From 9a5d2264a0780fc2afc1dc98f82e7d958b5ef2fd Mon Sep 17 00:00:00 2001
From: jiqing-feng <jiqing.feng@intel.com>
Date: Wed, 27 May 2026 14:48:31 +0800
Subject: [PATCH 1/2] fix flux tests OOM on 24G GPU

Signed-off-by: jiqing-feng <jiqing.feng@intel.com>
---
 tests/models/testing_utils/single_file.py     | 10 ++--
 .../test_models_transformer_flux.py           | 56 ++-----------------
 ...test_model_flux_transformer_single_file.py |  6 +-
 3 files changed, 15 insertions(+), 57 deletions(-)

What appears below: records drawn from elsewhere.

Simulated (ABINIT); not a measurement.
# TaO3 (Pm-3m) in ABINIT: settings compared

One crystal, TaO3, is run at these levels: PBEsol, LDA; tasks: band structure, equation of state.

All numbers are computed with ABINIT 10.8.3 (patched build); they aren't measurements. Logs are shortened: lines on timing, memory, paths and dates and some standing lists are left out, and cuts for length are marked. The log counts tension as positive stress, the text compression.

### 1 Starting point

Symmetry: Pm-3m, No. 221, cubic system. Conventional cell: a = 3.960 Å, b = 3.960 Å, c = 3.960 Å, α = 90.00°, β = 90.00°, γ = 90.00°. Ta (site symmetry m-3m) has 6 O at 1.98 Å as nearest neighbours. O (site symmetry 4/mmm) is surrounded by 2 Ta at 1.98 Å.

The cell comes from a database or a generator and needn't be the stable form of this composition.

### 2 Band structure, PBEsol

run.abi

diff --git a/tests/models/testing_utils/single_file.py b/tests/models/testing_utils/single_file.py
index e2b9dadb6140..2e2d7a435fb8 100644
--- a/tests/models/testing_utils/single_file.py
+++ b/tests/models/testing_utils/single_file.py
@@ -107,8 +107,8 @@ def teardown_method(self):
         backend_empty_cache(torch_device)
 
     def test_single_file_model_config(self):
-        pretrained_kwargs = {"device": torch_device, **self.pretrained_model_kwargs}
-        single_file_kwargs = {"device": torch_device}
+        pretrained_kwargs = {"device_map": "auto", **self.pretrained_model_kwargs}
+        single_file_kwargs = {"device_map": "auto"}
 
         if self.torch_dtype:
             pretrained_kwargs["torch_dtype"] = self.torch_dtype
@@ -127,8 +127,8 @@ def test_single_file_model_config(self):
             )
 
     def test_single_file_model_parameters(self):
-        pretrained_kwargs = {"device_map": str(torch_device), **self.pretrained_model_kwargs}
-        single_file_kwargs = {"device": torch_device}
+        pretrained_kwargs = {"device_map": "auto", **self.pretrained_model_kwargs}
+        single_file_kwargs = {"device_map": "auto"}
 
         if self.torch_dtype:
             pretrained_kwargs["torch_dtype"] = self.torch_dtype
@@ -259,7 +259,7 @@ def test_checkpoint_variant_loading(self):
             backend_empty_cache(torch_device)
 
     def test_single_file_loading_with_device_map(self):
-        single_file_kwargs = {"device_map": torch_device}
+        single_file_kwargs = {"device_map": "auto"}
 
         if self.torch_dtype:
             single_file_kwargs["torch_dtype"] = self.torch_dtype
diff --git a/tests/models/transformers/test_models_transformer_flux.py b/tests/models/transformers/test_models_transformer_flux.py
index b5e65f6e0dea..119fd17a21a0 100644
--- a/tests/models/transformers/test_models_transformer_flux.py
+++ b/tests/models/transformers/test_models_transformer_flux.py
@@ -13,13 +13,12 @@
 # See the License for the specific language governing permissions and
 # limitations under the License.
 
-import tempfile
 from typing import Any
 
 import pytest
 import torch
 
-from diffusers import BitsAndBytesConfig, FluxTransformer2DModel
+from diffusers import FluxTransformer2DModel
 from diffusers.models.embeddings import ImageProjection
 from diffusers.models.transformers.transformer_flux import FluxIPAdapterAttnProcessor
 from diffusers.utils.torch_utils import randn_tensor
@@ -344,6 +343,10 @@ def alternate_ckpt_paths(self):
     def pretrained_model_name_or_path(self):
         return "black-forest-labs/FLUX.1-dev"
 
+    @property
+    def torch_dtype(self):
+        return torch.bfloat16
+
 
 class TestFluxTransformerBitsAndBytes(FluxTransformerTesterConfig, BitsAndBytesTesterMixin):
     """BitsAndBytes quantization tests for Flux Transformer."""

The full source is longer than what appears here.